Anyway, I finally watched SUNRISE yesterday and I wasn’t disappointed. As always, I had to try to get in the right frame of mind for a silent film, but SUNRISE made it easier than most – it’s only an hour and a half long, and, being from 1927, it’s about as modern as you can get for the era. The bonus is that Murnau is a groundbreaking director who was ahead of his time.
SUNRISE is the story of a husband (George O’Brien) and wife (Janet Gaynor) who live in the country in an unspecified time and place -- the whole film has kind of a fairy tale quality, without really involving any elements of fantasy. O’Brien is tempted into an affair by a woman who is visiting from the nearby city (Margaret Livingston) and who hatches a plot to have Gaynor murdered. Livingston suggests O’Brien should lure Gaynor out into the water on his rowboat, and then drown her, making it look like an accident. O’Brien, like a doomed robot or zombie under the control of Livingston’s seduction, reluctantly sets the plan into motion, suggesting he and his wife take a day trip to the city across the water.

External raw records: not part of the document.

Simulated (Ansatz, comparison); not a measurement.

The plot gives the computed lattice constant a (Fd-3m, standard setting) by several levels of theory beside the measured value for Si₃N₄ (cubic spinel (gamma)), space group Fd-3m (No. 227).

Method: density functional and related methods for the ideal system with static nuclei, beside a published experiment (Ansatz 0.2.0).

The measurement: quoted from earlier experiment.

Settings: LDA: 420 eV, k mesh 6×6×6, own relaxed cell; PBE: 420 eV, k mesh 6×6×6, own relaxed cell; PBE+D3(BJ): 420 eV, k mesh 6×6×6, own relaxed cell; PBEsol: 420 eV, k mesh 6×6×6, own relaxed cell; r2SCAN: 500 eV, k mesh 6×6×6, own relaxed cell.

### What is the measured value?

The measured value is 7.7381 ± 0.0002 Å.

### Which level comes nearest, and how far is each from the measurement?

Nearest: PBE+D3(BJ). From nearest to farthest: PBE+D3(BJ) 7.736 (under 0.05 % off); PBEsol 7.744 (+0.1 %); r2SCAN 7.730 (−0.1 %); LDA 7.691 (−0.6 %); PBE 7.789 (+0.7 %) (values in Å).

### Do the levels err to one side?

This first half hour is pretty dark and moody. Without giving too much away, the husband and wife reach the city in spite of the murder plans, and things gradually lighten up. The rest of the film deals with their day out on the town, first as an estranged couple, then as a couple slowly forgiving each other, and finally as a couple at the height of their love for one another. They get spruced up at a barber shop, attend a stranger’s wedding, get their photograph taken, go to a carnival, and have a romantic dinner. Because of the out-of-time setting, the story plays out as more of a metaphorical allegory of a marriage, as opposed to a literal story, taking the viewer through decades of a relationship in only 24 hours.
The movie deals in many contrasts, not least of which has to do with the setting of the film – half of it takes place in the country side, which is idyllic in some shots and dark and foggy in others, while the other half takes place in the bustling city. Then, there’s the contrast between the “woman from the city” and Gaynor as the wife – the woman from the city is either clad in black or half disrobed, constantly smoking, overly concerned with her hair and shoes and lit harshly while the wife has plain clothes, non-descript hair, and is shot softly. There is only one main male character, the husband, but as the story unfolds he goes from a guilt-ridden, depressed, murderous monster to a light-hearted romantic hero, and the transformation is physical. In the first part of the film, O’Brien carries himself almost like Karloff would later in FRANKENSTEIN – stomping around, hunched shoulders, eyes downcast -- I wouldn't be surprised if James Whale took this as direct inspiration. O'Brien's hair is unkempt and his face is obscured by several days’ worth of stubble. Once he gets to the city, he gets cleaned up, starts walking upright, and even smiles.
The way SUNRISE is put together is strikingly modern. The filmic language is more like modern day films than it is like films that came before it or even films that came decades after it. The camera and editing have a freedom in this film that you don’t normally see in movies prior to. . . oh, I don’t know. . . the 60s? There are lots of long takes, often involving complex camera movements, the likes of which were later associated with guys like Scorsese, Altman, PT Anderson and DePalma – except they had technology and decades of collective experience on their side.
The most famous shot is an early one in which the camera follows O’Brien over rough terrain and through overgrown trees to his secret rendezvous with Livingston at the edge of a swamp. This involves not just the camera seemingly floating around and through obstacles, but also a set that includes the foreground foliage, a distant lake, and a ghostly moon on the horizon. There are similar shots, often following characters as they walk – the camera stalks Livingston as she strolls confidently through the country town, it follows the husband and wife as they cross a street in the city busy with traffic, cars careening everywhere, and it sits stationary in a trolley, looking over the shoulder of the conductor as we travel from the country into the heart of the city. Each of these involve amazing sets as most of the film was not shot on location, but on the Fox back lot, where limited space was transformed into vast country and cityscapes thanks to the magic of forced perspective.
A lot of what I’m saying here has been informed by the insightful and stimulating commentary by John Bailey provided as a special feature on the DVD version of the film that I watched, which I listened to partially because Roger Ebert’s review of the film mentioned it. Commentaries like this can be very valuable when it comes to putting a film in the proper context, especially one removed by decades of time. So much of film language is kind of subconscious that you don’t always fully realize what you’re looking at until you take a step back to examine it outside the moment. The DVD also contains outtakes from the cutting room floor, which is a pretty amazing find for a film of this age, and especially interesting to look at in a film with such complex camera set ups. This is why the DVD format (and Blu-ray) is so great – if you have the right DVD of the right film, you can give yourself a little self-taught film appreciation class.
Still, even without all that, you can tell you’re watching something special as SUNRISE unfolds. It doesn’t look like any other silent film I’ve ever seen, and is more fluidly put together than most sound films from the following decades.